CAMBRIDGE, MA – The catalog industry’s evolution over the past 20 years has forced marketers to give up much of the control over their businesses because of database marketing and the Internet, said Kevin Hillstrom, president of Mine that Data, in his keynote presentation the New England Mail Order Association’s spring conference.
Mr. Hillstrom, who previously worked at Lands’ End, Eddie Bauer and Nordstrom before starting his own consultancy, pointed to steps taken at Nordstrom to correct a failing catalog business.

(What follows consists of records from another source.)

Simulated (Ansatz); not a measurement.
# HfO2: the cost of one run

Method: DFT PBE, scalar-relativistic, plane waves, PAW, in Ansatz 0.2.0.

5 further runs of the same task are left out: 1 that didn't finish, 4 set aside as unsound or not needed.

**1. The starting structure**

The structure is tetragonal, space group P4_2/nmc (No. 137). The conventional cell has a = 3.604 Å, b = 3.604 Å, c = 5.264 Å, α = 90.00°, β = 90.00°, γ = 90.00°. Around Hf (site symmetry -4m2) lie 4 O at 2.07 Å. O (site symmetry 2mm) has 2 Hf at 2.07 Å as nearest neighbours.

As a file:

When he started working there several years ago, the first task was to generate a profit from the catalog. The direct team succeeded in doing this by identifying products that worked well in the catalog and running them over and over. But this success didn’t last long.
“The more we tried to get the catalog to work, the more the products in the catalog would stray from what was in the store,” Mr. Hillstrom said. This caused a disconnect for customers who would see one selection of merchandise in the catalog and something different in the store.
In 2004, the company put together a multichannel task force and stopped putting out a traditional catalog vehicle. The catalog morphed into an advertising vehicle that reflected what was in the stores.
This is an example of how direct marketers are giving away control of their business, Mr. Hillstrom said. Thanks to database marketing, e-commerce and search marketing, marketers are offloading pieces of their business, and customers are taking greater control of how they get to brands.
To help marketers counter this trend, he suggested that direct marketers review different areas of the business by looking at their repurchase rates. Mr. Hillstrom called any category with 60 percent or more of its customers making repurchases on a regular basis as being in “retention mode.” If 40 to 60 percent of customers are purchasing every year, the category is said to be in “hybrid mode.” If less than 40 percent are purchasing on an annual basis it is in “acquisition mode.”
Next, he said it was important to look at a customer’s “migration mode,” meaning their next likely action once they make a purchase. A category is in “isolation mode” if the buyers are loyal to that product, brand or channel, “equilibrium mode” if they tend to shop different channels and “transfer mode” if the customers are likely to switch to another channel.
At Nordstrom, they found that customers who bought online would most likely go to a store next. “This is a challenge if you’re trying to build an online business,” Mr. Hillstrom said.
As a result, Nordstrom was able to assign an acquisition and transfer strategy to its online business and a retention and isolation strategy to its stores.